Web Workers in Swift Wasm via DA

Geordie_J · September 27, 2022, 9:27pm

I have been interested in DA since it was announced, and today I thought of a potential use-case that I'd like to run by the community to see if it makes sense or if there's a better (easier / cleaner) way of doing it.

Today we launched a project that uses Swift Wasm to build parts of our mobile app for use in our web app in order to share code and improve performance there. We were able to use 100% of our mobile app's business logic for the most essential part of our app: the song "Player", where you learn how to play songs on piano. The project was a lot of fun for our team, and a huge success for us goals-wise, so we'd like to continue to improve what we've made there.

What I'd like to do next is move our (Swift) audio processing code off the main thread and into a Web Worker / Audio Worklet. There are many ways we might do that "by hand", but it seems to me like it could be a great use-case for DA.

From what I understand we could instantiate another instance of our Wasm binary in a web worker and serialize calls (i.e. messages) to and from the worker via a DistributedActorSystem. I think we'd have to do this because a worker cannot share memory with the JS main thread. Since distributed actors – kind of by definition – don't share memory space with each other, and pass messages that are serialized and deserialized at a defined boundary, it seems like the abstraction would fit quite well.

For our use case it'd probably be enough to call methods on the distributed actor (worker) and have it "return" a single value for each call. i.e. for our use case there can be a 1:1 relationship between calls to the actor and calls back from it. So that should be easy enough to implement.

That said, it'd be interesting to know if there are standard ways for "child" workers to call back to the "parent" process with DA (for later / other, more general, use cases). Is this just a case of creating another DA on the "parent" and calling it directly from the child? Or are there other, better, ways?

Is there something I'm missing? Basically I'd write the Distributed Actor System as follows: it would run some JavaScript code (via the fantastic JavaScriptKit), which creates a Worker that instantiates another copy of the Wasm binary (effectively forking the Wasm process in another thread). The JavaScript code it runs in the worker would set up the message exchange and the Swift DA-System code written would deal with (de)serialization.

Am I crazy? Or is this a good use case for DA?

edit: my biggest concern after looking at the DA repo is that the feature itself appears quite heavyweight. We are looking to save binary size where we can and it appears DA has dependencies on Foundation, NIO, Atomics, and more – this may end up being a blocker for us

ktoso · September 28, 2022, 12:11am

Hi there,
yeah that's definitely worth a try -- DA honestly are just "a framework (language feature) to build RPC frameworks" So if you have cases where there's calls between things and they can share source but won't be sharing memory -- that's exactly what distributed actors can be used for, to implement the RPC calls.

To clarify right away:

I assume you're looking at GitHub - apple/swift-distributed-actors: Peer-to-peer cluster implementation for Swift Distributed Actors - in that case, you're looking at a server side cluster implementation.

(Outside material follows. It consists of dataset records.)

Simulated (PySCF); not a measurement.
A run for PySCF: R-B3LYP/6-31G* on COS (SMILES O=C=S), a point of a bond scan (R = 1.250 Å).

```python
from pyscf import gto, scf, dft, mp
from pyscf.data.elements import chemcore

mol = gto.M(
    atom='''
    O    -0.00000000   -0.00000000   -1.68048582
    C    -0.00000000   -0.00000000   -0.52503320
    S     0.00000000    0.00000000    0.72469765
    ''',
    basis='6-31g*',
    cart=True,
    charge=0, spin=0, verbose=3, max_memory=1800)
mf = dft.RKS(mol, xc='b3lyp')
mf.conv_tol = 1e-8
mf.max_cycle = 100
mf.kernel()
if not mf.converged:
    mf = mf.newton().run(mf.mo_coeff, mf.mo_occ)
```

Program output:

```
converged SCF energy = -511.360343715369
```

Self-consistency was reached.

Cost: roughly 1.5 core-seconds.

This is completely unrelated to what you'd be building and using in wasm, so none of the dependencies or complexity applies to your wasm use case.

--

Having that said, I don't know if the wasm runtime can support the internals of distributed actors, we never tried. I suspect it is doable, but I just don't know if the runtime can handle it. It boils down to a lookup table of distributed target pointers (pointers to distributed funcs which we lookup and invoke), I'm not sure if that'd "just work" in wasm or if it has to be reimplemented there -- I suspect it would have to be though, since it is the runtime Distributed and Concurrency library which are doing this (and those are C++ implementations).

Library implementation wise, the only types you'd need to implement are contained in here, and documented in how they interact with eachother: https://github.com/apple/swift/blob/main/stdlib/public/Distributed/DistributedActorSystem.swift The Swift (Distributed) runtime parts are what implements the executeDistributedTarget function, and that's what I'm unsure about in wasm (at least as of now).

Long story short: definitely a great use-case, but I'm not sure if wasm runtime can support distributed actors today. If someone who knows more about the runtime could chime in that'd be helpful Maybe @Max_Desiatov ? Would be great if some folks who know the runtime could get together and push for support of distributed actors in there

ktoso · September 28, 2022, 12:12am

You just create a bunch of actors and model parent/child in terms of who holds references to whom etc. There's no special parent/child relationships of actors in Swift at this point.

Swift actors don't have supervision trees, though the distributed actors cluster library does have LifecycleWatch which is similar to supervisors from other distributed actor runtimes.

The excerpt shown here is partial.